Computer Vision

All source code can be found here for detailed functions and implementation.

How to run

Here is the sketchy ipython notebook for exploration of different parameter and cv functions.

To implement the edge detection script automatically, run python edge_detection.py [image_file_path] in terminal. The file path is optional: If no file path given, the script would start the camera system and ask the user to take a picture with space key.

To convert the generated edges to G-code convertible commands, run python generate_command.py [binary_image_path] in terminal.
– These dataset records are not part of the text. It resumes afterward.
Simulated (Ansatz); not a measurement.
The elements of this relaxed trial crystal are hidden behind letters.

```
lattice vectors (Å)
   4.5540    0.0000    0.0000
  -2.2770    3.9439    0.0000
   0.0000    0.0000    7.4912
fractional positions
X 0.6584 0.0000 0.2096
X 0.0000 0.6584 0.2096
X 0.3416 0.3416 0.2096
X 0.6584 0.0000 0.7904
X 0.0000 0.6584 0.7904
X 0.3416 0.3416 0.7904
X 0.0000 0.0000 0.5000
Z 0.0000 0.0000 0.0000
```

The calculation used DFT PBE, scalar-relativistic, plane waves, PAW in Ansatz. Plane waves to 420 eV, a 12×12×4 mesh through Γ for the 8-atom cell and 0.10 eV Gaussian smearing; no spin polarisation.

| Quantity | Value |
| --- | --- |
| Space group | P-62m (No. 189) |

Techniques In Image Processing

There are several techniques utilized in the cv process, especially for a low-resolution image. One issue with low resolution/ poor lighting image is the uneven background. Here is an example: original group photo

To deal with that, we could first increase the brightness: The bgr image (opencv default image channel) is first converted to hsv color space, then we could increase the v (value) channel then convert back to bgr to increase the brightness: brighter group photo

Then we need to turn the image to grayscale, grayscale is required for a majority of openCV operations.

Now we can see the noises in the background and the points would look disconnected. There is a built in function called Canny in openCV which is an edge detection algorithm based on change in contrast. If we just use Canny: brighter group photo Well, it doesn't look so right, does it?

So we continue with our customized edge detection process:

  • First we need to dilate the image: Dilation is a morphological transformation used to increase the size or thickness of the foreground object in an image. In most cases, dilation is used to connect two broken objects of an image. Which is just the use case in our case if we look at the edges from Canny.
  • We save the difference between dilated and the original gray image – we only save what’s in the front.
  • Then we need to deal with the noisy background! We could apply a gaussian filter where it blurs the image and therefore make the difference due to lighting innoticable and not detected.
  • Next we could find the difference between the product of blurring and the dilated image.
  • Finally we normalize the image to increase the contrast of the output edge image:
  • brighter group photo
It looks so much better now! We could also explore with different openCV functions and its parameters (like kernel sizes) in the jupyter notebook.

Edges to G-code

Now we have the binary image which contains the edges, how can we convert lines to motor movements?

  • We first need to convert the binary image into a list of pixel coordinates in x and y. This can be achieved by numpy.where, because a binary image is a matrix of x * y where mat[x][y] represents if pixel point (x,y) is black or white.
  • Once we have all the coordinates that should be drawn, we scale them so that the image does not exceed the boundary of the drawing bot. We find the largest difference in x and y and choose one axis as boundary to be scaled (depends on how we could keep the most of our image)
  • Then we group all the coordinates into groups of lines where all the coordinates in one list would be on the same line/ curve. This is done by setting arbitrary thresholds: if 2 points are 10 units apart in both axises, they do not belong to the same line.
  • Next we find the bezier curve for each of the line, because the parsing SVG to G-code functions take straight lines and bezier curves. This is done by a series of line fitting and transformation functions (math).
  • Now we could save the commands in a file to be converted to G-code!